January 25, 2011 15:50 IST

Rajeev Srinivasan on one of the best film festivals in India.

This is the second year in a row that I have managed to make it to the International Film Festival of Kerala in Trivandrum from December 10 to 17. Unfortunately, I could only spend two days at the event. It was definitely my loss, as I missed out on what surely were extremely interesting films

I continue to be amazed at how well the IFFK is organised. It is a miracle that in Kerala, which is known for lackadaisical attitudes, this festival goes like clockwork. Literally -- the films actually start on the dot at the appointed time. Once again, I had no trouble with my registration -- the same courteous and helpful Walter D'Cruz (although he was nursing a bad cold) made sure it took me no more than five minutes to get my media pass, just as he had done in 2009.

The festival is a bargain for penurious cineastes, as you get, for some Rs 300, a pass that allows you to see all 210 films over the space of seven days. Of course, it would be physically impossible to see all of them, but if you wished, you could see five a day, if you rushed from one theater to another, and you had tremendous stamina.

The logistics of figuring out what to see when and where is quite formidable, but there is a very well laid-out screening schedule that spans the ten theaters and one open-air auditorium. You could reserve seats for a show one the Internet or via SMS -- but for no more than three films a day, which seems more than adequate. Three is about all I could manage on any given day, so that I did not overdose.

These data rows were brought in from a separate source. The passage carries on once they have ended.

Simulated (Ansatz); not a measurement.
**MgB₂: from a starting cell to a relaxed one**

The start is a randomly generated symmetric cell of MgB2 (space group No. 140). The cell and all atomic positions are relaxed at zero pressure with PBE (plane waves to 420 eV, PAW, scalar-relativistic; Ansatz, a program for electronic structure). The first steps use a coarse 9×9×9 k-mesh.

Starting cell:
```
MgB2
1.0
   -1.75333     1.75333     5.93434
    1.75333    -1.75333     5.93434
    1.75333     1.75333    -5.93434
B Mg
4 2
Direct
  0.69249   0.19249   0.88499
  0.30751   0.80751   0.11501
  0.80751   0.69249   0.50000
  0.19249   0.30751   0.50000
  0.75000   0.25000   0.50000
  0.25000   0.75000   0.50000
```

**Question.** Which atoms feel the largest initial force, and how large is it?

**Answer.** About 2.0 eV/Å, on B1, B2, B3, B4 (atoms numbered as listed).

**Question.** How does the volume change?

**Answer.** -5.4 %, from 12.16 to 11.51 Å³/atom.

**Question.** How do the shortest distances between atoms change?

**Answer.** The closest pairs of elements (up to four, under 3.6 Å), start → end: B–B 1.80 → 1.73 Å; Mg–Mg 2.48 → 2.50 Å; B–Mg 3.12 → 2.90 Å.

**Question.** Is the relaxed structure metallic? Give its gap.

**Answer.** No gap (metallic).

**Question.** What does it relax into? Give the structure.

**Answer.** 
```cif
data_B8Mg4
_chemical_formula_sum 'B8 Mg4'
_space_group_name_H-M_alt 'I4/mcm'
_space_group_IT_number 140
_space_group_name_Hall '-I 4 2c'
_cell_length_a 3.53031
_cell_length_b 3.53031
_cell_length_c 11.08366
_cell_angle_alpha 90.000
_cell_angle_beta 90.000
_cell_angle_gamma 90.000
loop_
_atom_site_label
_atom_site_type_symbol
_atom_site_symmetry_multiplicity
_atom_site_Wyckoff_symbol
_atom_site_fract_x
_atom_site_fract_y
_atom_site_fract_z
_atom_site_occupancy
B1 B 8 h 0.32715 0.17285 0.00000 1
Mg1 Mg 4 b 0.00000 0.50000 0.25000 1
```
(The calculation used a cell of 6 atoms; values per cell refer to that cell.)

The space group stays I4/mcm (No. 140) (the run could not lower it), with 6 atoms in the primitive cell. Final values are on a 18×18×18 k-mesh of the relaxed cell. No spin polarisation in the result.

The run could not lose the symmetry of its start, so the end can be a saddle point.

The festival handbook is also very well-produced, a study in economy: each film has a brief description in English and Malayalam, the names of the director/actors, and which festivals it was shown at, and which awards it garnered. Short, simple, and enough to give one an idea of whether the film should be worth seeing. The show daily, an 8 page bilingual colour production, is also quite informative, especially about last-minute additions.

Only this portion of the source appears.